Paired Comparisons of Means. A family counseling service offers a 1-day program of training in meal planning which they claim is effective in reducing cholesterol levels of individuals completing the course. In order to assess the effectiveness of the program, a consumer advocacy group randomly samples the cholesterol levels of 50 program participants both one day before and one month after the course is taken. They then summarize the pairs of observations on the individuals by reporting the sample mean and sample standard deviation of the differences between the before and after observations of the 50 program participants. Their finding were \(\bar{d}=-11.73\) and \(s=3.89\).

(a) Assuming that the pairs of observations are iid outcomes from some bivariate normal population distribution with before and after means \(\mu_{\mathrm{b}}\) and \(\mu_{\mathrm{a}}\),

define the appropriate likelihood function for the mean \(\mu=\mu_{\mathrm{a}}-\mu_{\mathrm{b}}\) and variance \(\sigma^{2}\) of the population distribution of differences in pairs of cholesterol measurements. Use this likelihood function to define a GLR size .05 test of the hypothesis that the meal planning program has no effect, i.e. a test for \(H_{0}\) : \(\mu=0\) versus \(H_{a}\) : not \(H_{0}\). Test the hypothesis.

(b) Can you define an LM test of the null hypothesis in (a)? Can you test the hypothesis with the information available? If so, perform the test-if not, what other information would you need?

(c) Describe how you might test the hypothesis that the observations on paired differences are from a normal population distribution. What information would you need to test the hypothesis?

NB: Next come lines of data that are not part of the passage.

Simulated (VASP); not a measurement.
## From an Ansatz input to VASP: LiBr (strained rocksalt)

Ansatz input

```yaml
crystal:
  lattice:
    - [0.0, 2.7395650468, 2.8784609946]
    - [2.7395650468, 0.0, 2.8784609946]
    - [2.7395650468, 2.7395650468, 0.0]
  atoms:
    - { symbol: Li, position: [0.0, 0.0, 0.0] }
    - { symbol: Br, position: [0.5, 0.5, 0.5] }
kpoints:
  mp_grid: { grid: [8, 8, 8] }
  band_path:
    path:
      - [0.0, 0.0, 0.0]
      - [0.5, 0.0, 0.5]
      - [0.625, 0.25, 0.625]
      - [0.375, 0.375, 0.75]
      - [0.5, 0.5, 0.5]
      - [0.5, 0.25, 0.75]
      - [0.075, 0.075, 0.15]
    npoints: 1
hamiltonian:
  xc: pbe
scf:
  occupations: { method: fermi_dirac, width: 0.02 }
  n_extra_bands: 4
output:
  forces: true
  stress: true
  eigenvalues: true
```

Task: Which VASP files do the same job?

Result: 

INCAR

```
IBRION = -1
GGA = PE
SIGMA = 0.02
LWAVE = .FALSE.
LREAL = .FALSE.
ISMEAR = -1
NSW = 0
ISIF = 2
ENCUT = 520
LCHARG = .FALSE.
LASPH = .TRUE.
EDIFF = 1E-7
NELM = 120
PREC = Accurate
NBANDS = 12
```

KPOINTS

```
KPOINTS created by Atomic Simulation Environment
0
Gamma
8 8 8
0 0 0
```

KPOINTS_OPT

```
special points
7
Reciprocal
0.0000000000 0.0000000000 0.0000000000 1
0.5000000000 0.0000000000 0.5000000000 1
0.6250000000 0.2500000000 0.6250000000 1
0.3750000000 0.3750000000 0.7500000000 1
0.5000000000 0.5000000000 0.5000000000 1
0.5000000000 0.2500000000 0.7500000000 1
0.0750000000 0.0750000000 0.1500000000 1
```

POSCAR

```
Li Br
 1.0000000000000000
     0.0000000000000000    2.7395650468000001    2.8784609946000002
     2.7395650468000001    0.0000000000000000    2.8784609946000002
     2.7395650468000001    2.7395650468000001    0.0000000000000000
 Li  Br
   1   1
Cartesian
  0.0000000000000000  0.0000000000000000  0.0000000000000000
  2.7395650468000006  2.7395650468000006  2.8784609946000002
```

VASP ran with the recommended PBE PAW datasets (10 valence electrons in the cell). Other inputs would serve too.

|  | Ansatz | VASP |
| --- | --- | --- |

(d) Suppose that normality of the observations is not assumed. Can you define another test of the effectiveness of the meal planning program? If so, use the test to assess the effectiveness of the meal planning program. Discuss any differences that are required in the interpretation of the outcome of this test compared to the test in

(a) that you could perform if the observations were normally distributed.